Automating statistical production to free up analytical resources

This is a case study for Principle V4: Innovation and improvement.

The Reproducible Analytical Pipeline (RAP) is an innovation initiated by the Government Digital Service (GDS) that combines techniques from academic research and software development. It aims to automate certain statistical production and publication processes – specifically, the narrative, highlights, graphs and tables. Tailor made functions work raw data up into a statistical release, freeing up resource for further analysis. The benefits of RAP are laid out in the link above, but include:

  • Auditability – the RAP method provides a permanent record of the process used to create the report, moreover, using Git for version control producers have access to all previous iterations of the code. This aids transparency, and the process itself can easily be published
  • Speed – it is quick and easy to update or reproduce the report, producers can implement small changes across multiple outputs simultaneously. The statistician, now free from doing repetitive tasks, has more time to exercise their analytical skills
  • Quality – Producers can build automated validation into the pipeline and produce a validation report, which can be continually augmented. Statisticians can therefore perform more robust quality assurance than would be possible by hand in the timeframe from receiving data to publication.
  • Knowledge transfer – all the information about how the report is produced is embedded in the code and documentation, making handover simple
  • Upskill – RAP is an opportunity to upskill individuals by giving them the opportunity to learn new skills or develop existing ones. This also upskills teams by making use of underused coding skills that may exist within their resource; coding skills are becoming ubiquitous nowadays with many STEM subject students learning to code at university

RAP therefore enables departments to develop and share high-quality reusable components of their statistics processes. This ‘reusability’ enables increased collaboration, greater consistency and quality across government, and reduced duplication of effort.

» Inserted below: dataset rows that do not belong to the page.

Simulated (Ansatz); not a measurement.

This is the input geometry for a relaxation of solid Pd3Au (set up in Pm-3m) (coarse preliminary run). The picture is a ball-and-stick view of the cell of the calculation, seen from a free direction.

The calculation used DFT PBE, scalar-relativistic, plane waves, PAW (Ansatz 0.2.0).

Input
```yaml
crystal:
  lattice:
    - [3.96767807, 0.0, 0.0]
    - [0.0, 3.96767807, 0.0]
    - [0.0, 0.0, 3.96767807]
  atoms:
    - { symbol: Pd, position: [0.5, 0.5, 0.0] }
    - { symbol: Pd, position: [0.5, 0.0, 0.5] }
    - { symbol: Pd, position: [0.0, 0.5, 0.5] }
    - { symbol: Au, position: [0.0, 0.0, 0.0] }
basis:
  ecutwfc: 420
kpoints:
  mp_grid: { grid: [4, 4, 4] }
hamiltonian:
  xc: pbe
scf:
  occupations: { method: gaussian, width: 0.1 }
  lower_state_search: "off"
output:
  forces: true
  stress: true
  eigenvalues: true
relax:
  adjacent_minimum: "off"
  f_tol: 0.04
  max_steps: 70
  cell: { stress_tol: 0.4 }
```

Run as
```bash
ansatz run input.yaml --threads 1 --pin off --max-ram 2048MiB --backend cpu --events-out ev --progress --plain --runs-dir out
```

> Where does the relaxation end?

In June 2018, the Department for Transport (DfT) published its RAP debut with the automation of the Search and Rescue Helicopter (SARH) statistical tables. This was closely followed by the publication of Quarterly traffic estimates (TRA25) produced by DfT’s first bespoke Road Traffic pipeline R package. RAP methods are now being adopted across the department, with other teams building on the code already written for these reports. DfT have begun a dedicated RAP User Group to act as a support network for colleagues interested in RAPping.

DfT’s RAP successes have benefited from the early work and community code sharing approach of other departments, including:

  • Department for Digital, Culture, Media & Sport first published statistics using a custom-made R package, eesectors, in late 2016, with the code itself made freely available on GitHub.
  • Department for Education first published automated statistical tables of initial teacher training census data in November 2016, followed by the automated statistical report of pupil absence in schools in May 2017. DfE are now in the process of rolling out the RAP approach across their statistics publications
  • Ministry of Justice, as well as automating their own reports, have made a huge contribution with the development of the R package xltabr which can be used by RAPpers to easily format tables to meet presentation standards. Xtabr has also been made available to all on the Comprehensive R Archive Network.

The incorporation of data science coding skills with the traditional statistical production process, coupled with an online code sharing approach lends itself to increased collaboration, improved efficiency, and creates opportunities for government statisticians to provide further insights into their data.

Demonstrating transparency when linking and publishing data

This is a case study for Principle T6: Data governance.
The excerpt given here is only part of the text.